The game was broadcast nationally on TNT with a "player's only" announcer crew, which featured NBA Hall of Famer Isiah Thomas repeatedly questioning whether Karl-Anthony Towns is good enough to warrant his max contract. 

Despite Thomas' opinion, which is laughable, Towns finished with 34 points, 10 rebounds and three blocks to continue his dominant second-half push. 

Towns is averaging 24.6 points, 12.2 rebounds and 1.7 blocks per game this season and he continues to show up night after night despite playing for a lottery-bound team loaded with injuries and disappointments. 

Since the All-Star break, Towns is averaging 35 points and 13.6 rebounds, all while bouncing back from a car accident and a knee injury. 

The only part of Thomas' whine that was accurate is that Towns isn't leading the Wolves to the playoffs, which is all but certain now because they are six games out of the playoff picture with just 14 games remaining. 

Even so, Towns has been among the best players in the NBA this season and he's really turned it on the last two months. Entering play Tuesday, Towns leads the NBA in player efficiency rating by a large margin, according to RealGM. 

For the season, Towns is fourth in PER at 27.11. Only Anthony Davis, Giannis Antetokounmpo and James Harden are ranked ahead of the Wolves' 7-footer. 

In case you're wondering, Towns' PER is 232 spots ahead of Andrew Wiggins, who ranks 236th in the league at 12.00. 
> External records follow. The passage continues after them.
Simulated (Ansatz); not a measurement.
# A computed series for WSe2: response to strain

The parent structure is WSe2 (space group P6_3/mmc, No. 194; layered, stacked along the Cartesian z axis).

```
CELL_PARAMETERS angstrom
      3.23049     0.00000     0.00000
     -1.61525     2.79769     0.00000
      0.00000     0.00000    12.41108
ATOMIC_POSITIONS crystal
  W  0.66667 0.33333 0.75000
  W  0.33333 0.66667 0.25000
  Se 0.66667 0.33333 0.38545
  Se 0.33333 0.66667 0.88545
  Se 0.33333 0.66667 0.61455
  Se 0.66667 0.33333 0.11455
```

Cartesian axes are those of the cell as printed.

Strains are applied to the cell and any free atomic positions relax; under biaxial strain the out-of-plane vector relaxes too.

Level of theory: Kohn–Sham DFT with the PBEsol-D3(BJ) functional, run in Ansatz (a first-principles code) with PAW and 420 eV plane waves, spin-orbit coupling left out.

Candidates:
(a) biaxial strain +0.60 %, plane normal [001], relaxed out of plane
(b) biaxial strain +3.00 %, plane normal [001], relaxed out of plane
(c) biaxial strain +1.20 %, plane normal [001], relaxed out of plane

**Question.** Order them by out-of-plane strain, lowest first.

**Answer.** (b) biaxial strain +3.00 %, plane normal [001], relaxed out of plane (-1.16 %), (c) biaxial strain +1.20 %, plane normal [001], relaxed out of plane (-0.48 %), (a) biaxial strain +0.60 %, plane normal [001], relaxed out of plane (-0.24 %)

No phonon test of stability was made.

While Wiggins sat out another game because of a sore quad, Towns put on another show. He hammered down back-to-back vicious dunks on Mason Plumlee and later in the game crossed over All-Star Nikola Jokic to the point that Jokic stumbled from just inside the 3-point line and nearly fell backwards out of bounds on the baseline. 

Fourteen more games of KAT dominance and then the offseason for the Wolves, who will likely be picking in the back half of the lottery for the umpteenth time in franchise history.